Open Systems Connect Model and Authentication

Let’s just take a moment then to look at the OSI layer. This is the segmentation of the Open Systems Interconnect model, which is standardized as an international standard, and it’s a way of segmenting the different layers of the network. We have the physical layer.

The physical layer: the type of traffic we have with the physical layer is zeros and ones. So we have signal or no signal on a copper wire, light or no light on a fibre optic cable.

The datalink layer: here we see at layer two, frames, as a type of traffic. The type of devices at layer two, we see switches, and at layer two, this is pre-IP address. We don’t see an IP address at layer two. Instead, the address we see at layer two is the burnt in address, the 48-bit MAC address, Media Access Control address. This is the address that arrives with the equipment. Each network device has a Media Access Control address burnt in as part of the hardware. It is possible using tools to change this, but it arrives with a hardware address, and it’s called the burnt-in address because it is pre-configured.

The 48 bit MAC address at layer two is segmented into two halves. The first relates to the manufacturer ID and the second half relates to the device ID. Put together, that creates a globally unique ID that’s baked into the hardware. At layer three, we see IP addresses arising. At layer three, we have an IP address, and the type of traffic we see at layer three is a packet. The devices we see at layer three are typically firewalls and routers. And here we see the segmentation of higher level traffic from the application layer. It’s chopped up into packets for transmission. And the routers, their job is to try and get those packets to the next closest hop to their destination.

The term packet switching arises at layer three because the routers may send each packet via different router interface, depending on the interface it thinks works best at that particular time. So it may send 10 packets down the first interface, but then if that’s congested, it may use the second interface. So it may load balance the traffic between different interfaces. So there’s no guarantee of a dedicated route for that traffic. At layer four, we’ve got the transport layer. The addresses we see at layer four are actually ports. We mentioned port 53 for DNS, port 389 for LDAP. So here we see the transport layer ports, these are the addresses.

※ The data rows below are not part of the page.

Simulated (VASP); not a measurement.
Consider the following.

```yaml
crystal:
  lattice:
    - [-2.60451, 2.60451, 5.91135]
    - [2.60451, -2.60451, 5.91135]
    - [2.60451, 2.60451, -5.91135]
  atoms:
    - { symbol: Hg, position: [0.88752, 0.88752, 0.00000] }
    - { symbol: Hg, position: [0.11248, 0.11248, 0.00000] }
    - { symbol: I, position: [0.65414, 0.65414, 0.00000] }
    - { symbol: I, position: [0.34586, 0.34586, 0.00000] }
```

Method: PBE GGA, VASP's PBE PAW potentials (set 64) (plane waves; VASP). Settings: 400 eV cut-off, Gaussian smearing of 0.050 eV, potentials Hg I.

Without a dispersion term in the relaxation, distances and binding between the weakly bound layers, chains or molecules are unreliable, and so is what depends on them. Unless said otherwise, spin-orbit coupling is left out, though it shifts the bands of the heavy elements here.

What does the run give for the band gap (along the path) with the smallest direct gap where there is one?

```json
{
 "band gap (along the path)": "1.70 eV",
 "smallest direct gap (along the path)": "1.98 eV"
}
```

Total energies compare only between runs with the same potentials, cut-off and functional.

So one IP address representing a host, maybe suffixed with a number of different ports. If the IP address is the equivalent of a house, then the ports are equivalent to the different doors and windows through which we can access the property. At layer four, the devices we see, again, are routers and firewalls, typically. At layer five, we see the session layer. The session layer has no security. It’s worthwhile remembering, so the session layer does not concern itself with security. Layer six, we see the presentation layer. This is about formatting to the correct format, things like ASCII. And layer seven is the application layer. This is not the application itself, this is typically the network stack on the client operating system.

So we can look at authentication at different points in this layer. If we’re logging onto a web page, typically we’re logging on at layer seven, at the application layer. But we can log in at a far lower level. We can restrict or grant access based on a port at layer four, based on an IP address at layer three, but we have a layer two authentication which occurs before an IP address is even in play. So layer two authentication allows us to authenticate at a switch level, or via wireless. So here we are using the Media Access Control, the MAC address, as a form of authentication.

We can use pre-shared keys, and we can use this in combination with 802.1x to provide a really strong model for authenticating to wireless. So layer two authentication, we can integrate with something like Radius and an identity provider - something like Active Directory - and this enables individual switchports and wireless access to be controlled at layer two before IP addresses are even assigned. By the time a DHCP server or a client is getting, obtaining an IP address, that device is on the network. At layer two, that happens at a much earlier stage, it happens at a precursor to that. So this controls network access before IP assignment.

The benefit of this as well is it leverages the existing authentication infrastructure provided by a service like Active Directory, and uses Radius to provide the interface between the managed network device and the active directory server. So here we see a typical 802.1x architecture. We have the client connecting to a Wireless Access Controller. The Wireless Access Controller passes the information to the Radius server. The Radius server checks with Active Directory, and Active Directory passes the response back along. And if that process is successful, then the client is authenticated at layer two, and can move forward to requesting an IP address at layer three.

We said for layer three, we have access control lists, which can provide or restrict access based on an IP address or a port. We encounter technologies like WISPr Authentication. WISPr stands for Wireless Internet Service Provider Roaming. And this is a method for browser-based or smart client login at a captive portal. This is what you see with a lot of the wireless hotspots. You get a browser popping up, whatever URL you type into the web browser, it pops up with a login prompt for that network. This integrates again with Radius, and provides a method of logging, authenticating through SSL - Secure Sockets and XML protocols. And this was first supported by Aruba, the wireless provider Aruba.